The normality assumption states that the data is normally distributed. This post touches on the importance of normality of data and illustrates how to check for normality of data in SPSS.
Why is normality of data important?
The normality assumption is important for all parametric tests.
Parametric tests are tests that assume that the parameters of the population from which the sample is drawn are normally distributed.
Examples of parametric tests include: t-tests, analysis of variance (ANOVA), and linear regression.

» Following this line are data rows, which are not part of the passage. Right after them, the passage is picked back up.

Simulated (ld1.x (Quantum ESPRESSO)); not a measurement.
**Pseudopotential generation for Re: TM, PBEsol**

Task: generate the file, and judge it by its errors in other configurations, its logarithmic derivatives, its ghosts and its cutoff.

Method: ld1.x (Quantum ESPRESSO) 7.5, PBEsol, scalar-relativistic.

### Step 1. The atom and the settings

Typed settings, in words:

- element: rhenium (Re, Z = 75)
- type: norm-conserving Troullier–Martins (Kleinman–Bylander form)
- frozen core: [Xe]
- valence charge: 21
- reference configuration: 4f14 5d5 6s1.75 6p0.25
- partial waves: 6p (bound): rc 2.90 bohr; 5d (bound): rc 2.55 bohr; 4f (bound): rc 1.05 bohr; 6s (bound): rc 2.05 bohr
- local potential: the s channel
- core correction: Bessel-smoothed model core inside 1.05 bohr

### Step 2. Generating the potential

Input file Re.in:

Characteristics of normal distribution
A normal distribution will have the following key characteristics:
The distribution is symmetrical in appearance, that is, the left side and the right side are almost identical.
The distribution has a bell shape.
The mean, median and mode are almost the same.
Methods for checking normality of data
There are two methods for checking whether a data is normally distributed or not.
These include: graphical methods and numerical (statistical) methods.
Graphical methods
The most common graphs used to check for normality of data include: histogram, box plot, P-P plot, and Q-Q plot.
Numerical methods
The most common numerical/statistical tests used to check for normality of data include: comparing the mean, median and the mode, skewness, the Shapiro-Wilk test, and the Kolmogorov-Smirnov test.
All these tests and graphs can be carried out in SPSS using one command.
How to check for normality of data in SPSS
It is easy to perform both graphical and numerical tests of normality of data in SPSS using only one command: the Explore command.
The procedures are as follows:
Click Analyze > Descriptive Statistics > Explore
The Explore dialogue box will open. Move the variable you want to check for normality into the “Dependent List” box either by dragging-and-dropping or by using the arrow button.
Then click on the “Plots” button.
From the dialogue box, check the options “histogram” and “normality plots with tests.” You may also check the “stem-and-leaf” option.
Click Continue then OK.
SPSS Output
SPSS will produce a number of outputs including statistical/numerical results as well as graphs.
In the example above, we tested for the normality of the variable “age of the respondents”. The outputs produced are as follows:
Output 1: Statistical results
The first output is the descriptive statistics which include: mean, median, skewness, kurtosis, among others.
The first output is the descriptive statistics. Compare the mean with the median values to see if they are the same or almost the same. If they are the same, then the data is normally distributed. If they are not the same, then the data is not normally distributed.
Next, check the skewness value. If the value lies between -1 and -0.5, the data is said to be slightly negatively skewed. If the skewness value lies between +1 and 0.5, the data is said to be slightly positively skewed. In the above output, the skewness value is .620, which lies between 0.5 and +1 therefore we can conclude that the data is slightly positively skewed.
Output 2: The Tests of Normality table
The second output produced is the table of Tests of Normality, which gives the results of two tests: the Kolmogorov-Smirnov test and the Shapiro-Wilk test.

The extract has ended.